Announcing a US$3 billion contribution to a UN-backed climate change mitigation fund, Obama said the China-US deal unveiled earlier this week showed the way forward.

“If China and the US can agree on this, then the world can agree on this — we can get this done,” he said in a speech on the sidelines of the G20 summit in Brisbane.

Climate experts conceded that Republican opposition meant Obama could struggle to fulfil his $3 billion commitment, but said he was fuelling momentum for change in an area where talks have faltered since the historic Kyoto Protocol of 1997.

“You can sense the energy lifting in this critical conversation across the planet — the game has changed,” Greenpeace Australia chief executive David Ritter told AFP.

“A global deal has become more likely, no question. Climate is now front and centre for the US, it’s front and centre for China, that means it’s front and centre for all of us.”

Obama outlined his pledge to the Green Climate Fund (GCF) in a speech at the University of Queensland, telling the audience he wanted to ensure his grandchildren could visit Australia’s famed Great Barrier Reef “50 years from now”.

He said the fund would help developing nations cope with climate-related issues such as rising seas while also backing environmentally friendly infrastructure projects.

“(It will) let them leapfrog some of the dirty industries that powered our development and go straight to a clean-energy economy,” he said.

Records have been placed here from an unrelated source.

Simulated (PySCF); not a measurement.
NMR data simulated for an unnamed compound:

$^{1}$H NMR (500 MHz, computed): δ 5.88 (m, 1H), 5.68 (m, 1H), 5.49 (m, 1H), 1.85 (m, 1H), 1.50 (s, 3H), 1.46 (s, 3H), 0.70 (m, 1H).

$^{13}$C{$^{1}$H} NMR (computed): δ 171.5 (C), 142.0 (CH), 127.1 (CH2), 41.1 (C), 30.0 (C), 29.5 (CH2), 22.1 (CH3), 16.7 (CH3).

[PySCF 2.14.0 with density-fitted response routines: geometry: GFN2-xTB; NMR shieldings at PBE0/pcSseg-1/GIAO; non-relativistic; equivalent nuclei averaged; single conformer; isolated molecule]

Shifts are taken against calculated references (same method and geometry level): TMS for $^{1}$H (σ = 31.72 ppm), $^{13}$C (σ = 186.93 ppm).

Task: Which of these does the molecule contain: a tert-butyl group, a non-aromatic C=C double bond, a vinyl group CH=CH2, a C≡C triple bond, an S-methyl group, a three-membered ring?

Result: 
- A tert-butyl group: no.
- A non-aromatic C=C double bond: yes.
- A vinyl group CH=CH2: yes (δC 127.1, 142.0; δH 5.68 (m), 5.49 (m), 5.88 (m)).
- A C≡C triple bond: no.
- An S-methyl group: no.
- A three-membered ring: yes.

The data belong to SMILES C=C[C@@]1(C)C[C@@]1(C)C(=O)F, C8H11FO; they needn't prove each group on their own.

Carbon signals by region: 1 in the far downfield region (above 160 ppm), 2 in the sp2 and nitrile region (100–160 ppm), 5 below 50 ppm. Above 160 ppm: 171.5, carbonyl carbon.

Obama’s announcement stymied efforts by G20 host Tony Abbott — who questions the science of man-made climate change — to reduce the issue to the margins of the Brisbane summit.

Despite Prime Minister Abbott’s reluctance, climate change appears set to be mentioned in the G20 leaders’ final communique on Sunday, a concession to US and European pressure that was described as a ‘victory’ by a French diplomatic source.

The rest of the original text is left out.